Theodore Rex. . - Moose Tracking - book review
Washington Monthly, Jan-Feb, 2002 by Howard B. Schaffer
THEODORE REX by Edmund Morris Simon & Schuster, $35.00
A HUNDRED YEARS AGO, TO THE consternation and dismay of the conservative leadership of his own Republican party, Theodore Roosevelt became the 26th president of the United States. It proved a turning point in American history. The youngest and, by any reckoning, one of the most dynamic and fascinating men ever to reach the White House, Roosevelt--the Theodore Rex of Edmund Morris's highly readable new biography--followed a long succession of mediocrities who had presided over the country in the 36 years after the death of Lincoln.

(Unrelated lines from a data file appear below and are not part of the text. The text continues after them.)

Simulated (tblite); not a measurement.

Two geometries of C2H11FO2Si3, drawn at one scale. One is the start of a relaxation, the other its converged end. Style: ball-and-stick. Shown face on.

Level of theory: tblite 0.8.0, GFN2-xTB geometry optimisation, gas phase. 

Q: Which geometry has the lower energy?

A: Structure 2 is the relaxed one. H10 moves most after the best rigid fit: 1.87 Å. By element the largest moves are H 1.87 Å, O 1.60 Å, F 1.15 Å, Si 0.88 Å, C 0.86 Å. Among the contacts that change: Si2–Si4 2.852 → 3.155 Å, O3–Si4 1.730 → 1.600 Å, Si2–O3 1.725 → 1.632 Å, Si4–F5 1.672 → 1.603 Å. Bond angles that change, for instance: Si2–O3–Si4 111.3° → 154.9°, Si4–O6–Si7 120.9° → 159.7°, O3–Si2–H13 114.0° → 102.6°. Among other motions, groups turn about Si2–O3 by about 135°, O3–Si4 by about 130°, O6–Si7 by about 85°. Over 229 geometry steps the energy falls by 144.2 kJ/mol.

Like his assassinated predecessor William McKinley, these mostly forgotten men felt no need to exercise the power and influence inherent in the presidency and were largely overshadowed by the congressional leaders, industrial tycoons and Wall Street bankers who dominated the American scene in the post-Civil War years. Roosevelt rejected their legacy and made the White House a powerful force in shaping the nation's political, economic and social life. The first president to begin his term in the 20th century, he had an impact on the governing of the country that endured long after he left office in 1909 after completing his second administration.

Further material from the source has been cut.